Search code examples
pythonobserver-patternproducer-consumer

Is this an insane implementation of producer consumer type thing?


# file1.py

class _Producer(self):

  def __init__(self):
    self.chunksize = 6220800
    with open('/dev/zero') as f:
      self.thing = f.read(self.chunksize)
    self.n = 0
    self.start()

  def start(self):
    import subprocess
    import threading

    def produce():
      self._proc = subprocess.Popen(['producer_proc'], stdout=subprocess.PIPE)
      while True:
        self.thing = self._proc.stdout.read(self.chunksize)
        if len(self.thing) != self.chunksize:
          msg = 'Expected {0} bytes.  Read {1} bytes'.format(self.chunksize, len(self.thing))
          raise Exception(msg)
        self.n += 1

    t = threading.Thread(target=produce)
    t.daemon = True
    t.start()
    self._thread = t

  def stop(self):
    if self._thread.is_alive():
      self._proc.terminate()
      self._thread.join(1)

producer = _Producer()
producer.start()

I have written some code more or less like the above design, and now I want to be able to consume the output of producer_proc in other files by going:

# some_other_file.py
import file1
my_thing = file1.producer.thing 

Multiple other consumers might be grabbing a reference to file.producer.thing, they all need to use from the same producer_proc. And the producer_proc should never be blocked. Is this a sane implementation? Does the python GIL make it thread safe, or do I need to reimplement using a Queue for getting data of the worker thread? Do consumers need to explicitly make a copy of the thing?

I guess am trying to implement something like Producer/Consumer pattern or Observer pattern, but I'm not really clear on all the technical details of design patterns.

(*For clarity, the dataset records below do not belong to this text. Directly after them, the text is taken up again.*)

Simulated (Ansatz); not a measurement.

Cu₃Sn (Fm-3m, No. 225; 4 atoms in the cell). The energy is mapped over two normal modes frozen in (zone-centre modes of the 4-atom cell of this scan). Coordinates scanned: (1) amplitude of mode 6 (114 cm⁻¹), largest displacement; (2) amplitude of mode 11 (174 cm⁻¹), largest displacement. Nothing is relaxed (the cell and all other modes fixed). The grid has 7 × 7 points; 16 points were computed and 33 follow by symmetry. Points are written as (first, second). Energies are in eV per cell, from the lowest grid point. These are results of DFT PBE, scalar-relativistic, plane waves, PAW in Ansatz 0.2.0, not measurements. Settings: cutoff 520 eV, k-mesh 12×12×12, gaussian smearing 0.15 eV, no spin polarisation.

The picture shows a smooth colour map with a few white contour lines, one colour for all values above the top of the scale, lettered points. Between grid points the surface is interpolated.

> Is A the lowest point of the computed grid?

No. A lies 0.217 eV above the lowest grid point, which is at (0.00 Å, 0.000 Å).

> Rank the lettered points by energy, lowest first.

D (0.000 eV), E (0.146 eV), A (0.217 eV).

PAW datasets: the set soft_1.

  • A single producer is constantly making things
  • Multiple consumers using things at arbitrary times
  • producer.thing should be replaced by a fresh thing as soon as the new one is available, most things will go unused but that's ok
  • It's OK for multiple consumers to read the same thing, or to read the same thing twice in succession. They only want to be sure they have got the most recent thing when asked for it, not some stale old thing.
  • A consumer should be able to keep using a thing as long as they have it in scope, even though the producer may have already overwritten his self.thing with a fresh new thing.

Solution

  • Given your (unusual!) requirements, your implementation seems correct. In particular,

    • If you're only updating one attribute, the Python GIL should be sufficient. Single bytecode instructions are atomic.
    • If you do anything more complex, add locking! It's basically harmless anyway - if you cared about performance or multicore scalability, you probably wouldn't be using Python!
    • In particular, be aware that self.thing and self.n in this code are updated in a separate bytecode instructions. The GIL could be released/acquired between, so you can't get a consistent view of the two of them unless you add locking. If you're not going to do that, I'd suggest removing self.n as it's an "attractive nuisance" (easily misused) or at least adding a comment/docstring with this caveat.
    • Consumers don't need to make a copy. You're not ever mutating a particular object pointed to by self.thing (and couldn't with string objects; they're immutable) and Python is garbage-collected, so as long as a consumer grabbed a reference to it, it can keep accessing it without worrying too much about what other threads are doing. The worst that could happen is your program using a lot of memory from several generations of self.thing being kept alive.

    I'm a bit curious where your requirements came from. In particular, that you don't care if a thing is never used or used many times.